<< view all Experts

Prof Jussi M. Hanhimaki

Position(s):

Professor of International History in the Department of International History at the Graduate Institute (HEID),Geneva

Jussi M. Hanhimäki is Professor of International History at the Graduate Institute of International and Development Studies in Geneva. In 2006 he was named Finland Distinguished Professor by the Academy of Finland. Hanhimäki is the recipient of the Bernath Prize from the Society for Historians of American Foreign Relations (SHAFR) and has authored or co-authored thirteen books and countless articles and chapters. In addition to English, his work has appeared in Arabic, Finnish, French, German, Italian, Swedish and Turkish.

A specialist of the international history of the Cold War, transatlantic relations, and the role of international institutions, Hanhimäki has held fellowships at the Charles Warren Center for Studies in American History at Harvard University; the Contemporary History Institute at Ohio University; the Norwegian Nobel Institute, the Woodrow Wilson International Center for Scholars, the United States Institute of Peace, and LSE IDEAS. His research has been supported by grants from the Social Sciences and Humanities Research Council of Canada, the Academy of Finland, the British Academy, and the Swiss National Science Foundation.

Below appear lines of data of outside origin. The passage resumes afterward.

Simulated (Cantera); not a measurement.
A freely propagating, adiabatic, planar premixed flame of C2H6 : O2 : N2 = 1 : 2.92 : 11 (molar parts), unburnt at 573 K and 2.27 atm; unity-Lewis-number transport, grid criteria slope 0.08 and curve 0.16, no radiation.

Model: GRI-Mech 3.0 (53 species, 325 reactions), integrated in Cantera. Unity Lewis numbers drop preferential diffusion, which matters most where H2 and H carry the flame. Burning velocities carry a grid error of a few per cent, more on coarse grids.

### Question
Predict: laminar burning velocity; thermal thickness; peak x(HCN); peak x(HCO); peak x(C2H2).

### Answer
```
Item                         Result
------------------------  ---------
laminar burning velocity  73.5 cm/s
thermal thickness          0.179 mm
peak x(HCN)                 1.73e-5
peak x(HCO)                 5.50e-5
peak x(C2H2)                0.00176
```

Among Hanhimäki's publications are: An International History of Terrorism: Western and Non-Western Experiences (2013); The Rise and Fall of Détente: American Foreign Policy and the Transformation of the Cold War (2013); Transatlantic Relations Since 1945: An Introduction (2012); The United Nations: A Very Short Introduction (2008, 2015); The Flawed Architect: Henry Kissinger and American Foreign Policy (2004); The Cold War: A History in Documents and Eyewitness Accounts (2003); and International History of the Twentieth Century and Beyond (2003, 2008, 2015). He is an editor of the journal Cold War History.

Hanhimäki is currently working on a joint biography of Henry Kissinger and Zbigniew Brzezinski and a ‘transnational’ history of the Cold War.